Monthnotes: January 2023
Posted: 30th of January, 2023
Inspired by Simon Willison, and his use of weeknotes, I’ve decided to start providing a semi-regular update on what I’ve been doing with regards to Cricsheet. As I know I’m very unlikely to be consistent enough to do this every week I’m starting out slowly (and hopefully more realistically) and have decided to go with “monthnotes” instead. As we reach the end of the end of the first month of 2023 now seems as good a time as any to start. With that in mind, I’m going to provide an update on what I’m been working on since late last year. Let’s see how this goes.

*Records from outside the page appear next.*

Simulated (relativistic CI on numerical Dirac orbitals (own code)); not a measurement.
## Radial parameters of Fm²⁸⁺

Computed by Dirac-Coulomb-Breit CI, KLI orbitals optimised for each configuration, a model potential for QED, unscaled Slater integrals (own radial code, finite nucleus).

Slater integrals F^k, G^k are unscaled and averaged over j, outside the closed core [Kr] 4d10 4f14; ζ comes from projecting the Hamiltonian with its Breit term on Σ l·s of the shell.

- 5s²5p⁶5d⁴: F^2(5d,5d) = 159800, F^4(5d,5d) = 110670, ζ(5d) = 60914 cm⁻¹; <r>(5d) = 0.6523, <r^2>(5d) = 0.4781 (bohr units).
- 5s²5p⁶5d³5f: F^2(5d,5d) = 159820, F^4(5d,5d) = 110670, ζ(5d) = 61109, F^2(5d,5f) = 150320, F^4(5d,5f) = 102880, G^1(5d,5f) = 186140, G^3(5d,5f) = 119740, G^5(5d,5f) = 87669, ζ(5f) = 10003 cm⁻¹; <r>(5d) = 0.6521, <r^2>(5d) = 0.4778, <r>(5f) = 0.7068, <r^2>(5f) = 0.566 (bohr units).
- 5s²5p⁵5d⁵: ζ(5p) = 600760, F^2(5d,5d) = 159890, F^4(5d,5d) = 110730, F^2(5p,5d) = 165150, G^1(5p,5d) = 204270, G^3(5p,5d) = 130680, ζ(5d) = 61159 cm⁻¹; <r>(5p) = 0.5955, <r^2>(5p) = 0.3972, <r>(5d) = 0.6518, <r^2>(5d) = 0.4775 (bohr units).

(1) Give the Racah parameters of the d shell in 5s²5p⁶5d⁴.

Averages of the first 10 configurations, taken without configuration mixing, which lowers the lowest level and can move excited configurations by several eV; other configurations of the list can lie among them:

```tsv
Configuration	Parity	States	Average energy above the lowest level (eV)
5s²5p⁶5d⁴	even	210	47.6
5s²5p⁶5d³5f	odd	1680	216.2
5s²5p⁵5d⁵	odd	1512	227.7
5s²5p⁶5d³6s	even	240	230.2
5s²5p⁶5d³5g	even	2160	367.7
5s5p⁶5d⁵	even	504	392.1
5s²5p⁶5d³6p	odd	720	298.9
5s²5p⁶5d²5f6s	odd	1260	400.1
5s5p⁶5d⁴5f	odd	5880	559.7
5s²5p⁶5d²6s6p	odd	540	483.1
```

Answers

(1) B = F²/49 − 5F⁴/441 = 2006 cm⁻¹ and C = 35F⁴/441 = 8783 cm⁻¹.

Adding previously missing tests
I’ve succeeded in adding the data for two Test matches which I had previously listed as “missing”, the 5th Ashes Test in January 2003, and the 4th India vs Australia Test in January 2004. In the former I was finally able to resolve an issue regarding the runs conceded by Lee and Gillespie in the 1st innings, and in the latter I identified the issue with the total number of boundaries listed for Martyn and Lee in the 4th innings.
I’m cautiously optimistic that the same method I used to help resolve those discrepancies can be used some other missing matches of that period, however it’s a painstaking process so I’ll just fit it in when I have nothing else to do.
Adding the Syed Mushtaq Ali Trophy
I’ve added data for 648 matches from the Syed Mushtaq Ali Trophy seasons for 2016 to 2021 seasons. I was able to do this due to the fortuitous discovery that the BCCI website has ball-by-ball information hidden within the JSON data for some matches on the site. It’s not perfect, and I’ve had to work around some interesting idiosyncrasies, however it was doable and I’m happy to have the match data available.
You may have noticed that I didn’t mention the most recent (2022) season of the Trophy. Sadly the JSON data for every match I’ve checked from that season is incomplete. Only minimal data is provided for each delivery and I can’t fill in the details. I’ll check on a regular basis to see if the situation changes, but until it does I won’t be able to add the most recent iteration of the competition.
In order to be able to add data from the BCCI website I unsurprisingly needed to be able map player ids from the site to existing Cricsheet Register ids. This has resulted in the addition of some new columns to the register data, along with 1,329 ids mapping to existing entries.
A new outcome method - VJD
Another result of the addition of the Syed Mushtaq Ali Trophy to the site is that the various data formats (for example, JSON) now support another outcome method (
VJD) which indicates that the winner of a match was determined by the Jayadevan system, an alternative to the Duckworth-Lewis-Stern system. This new system has been used in a number of seasons of the competition, and may well be used in the future, and now there is support.
Twitter and Mastodon
The project has joined the exodus from Twitter and moved to Mastodon. The old account had 1,574 followers, and the new one has just 17, however hopefully that will grow, and the account can be useful.
The new profile is at https://nitech.online/@cricsheet, or you can follow @email@example.com in your preferred Mastodon client. If you’re not ready to join Mastodon yourself but know about RSS you can subscribe to updates at https://firstname.lastname@example.org.
Adding matches from scorebooks
Finally I’m working on a small project to allow me to generate ball-by-ball data from scorebooks. This will allow me to convert some of the scorecards from the wonderful Women’s Cricket History into actual data files. I’m still ironing out the kinks, but it’s looking hopeful.